A stock split means splitting one share into many — e.g., one share of ₹500 split into 5 shares of ₹100. It is a tool to regulate the market price of shares.

Why split? If a share's price climbs too high, it becomes less tradable. For example, if a company's share rises from ₹50 to ₹1,000 over the years, it may move out of the reach of many small investors. A split lowers the per-share price back into an affordable range.

> Note: A stock split changes the number of shares and face value, but not the total market capitalisation — the company's value and each holder's total stake are unchanged.

### Advantages

1. Makes shares affordable to small investors.

2. A larger number of shares can increase the number of shareholders, raising the investment potential.

### Limitations

1. Additional expenditure is incurred on the split process.
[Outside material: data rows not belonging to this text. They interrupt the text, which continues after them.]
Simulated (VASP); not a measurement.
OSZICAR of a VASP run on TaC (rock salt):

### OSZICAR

2. A low share price may attract speculators / short-term investors, which companies generally do not prefer.

Worked example

### Example 1

5-for-1 split: One share of face value ₹500 is split into 5 shares of ₹100 each. A holder of 100 shares (₹50,000 face value) now holds 500 shares (still ₹50,000 face value). Total value is unchanged; only the per-share price and share count change.

⚠️ Common exam mistakes

  • Believing a stock split increases the company's total value or a shareholder's wealth — only the number of shares and the price-per-share change.
  • Confusing a stock split (reduces face value, no change in capital) with a bonus issue (capitalises reserves) or a buyback (reduces capital).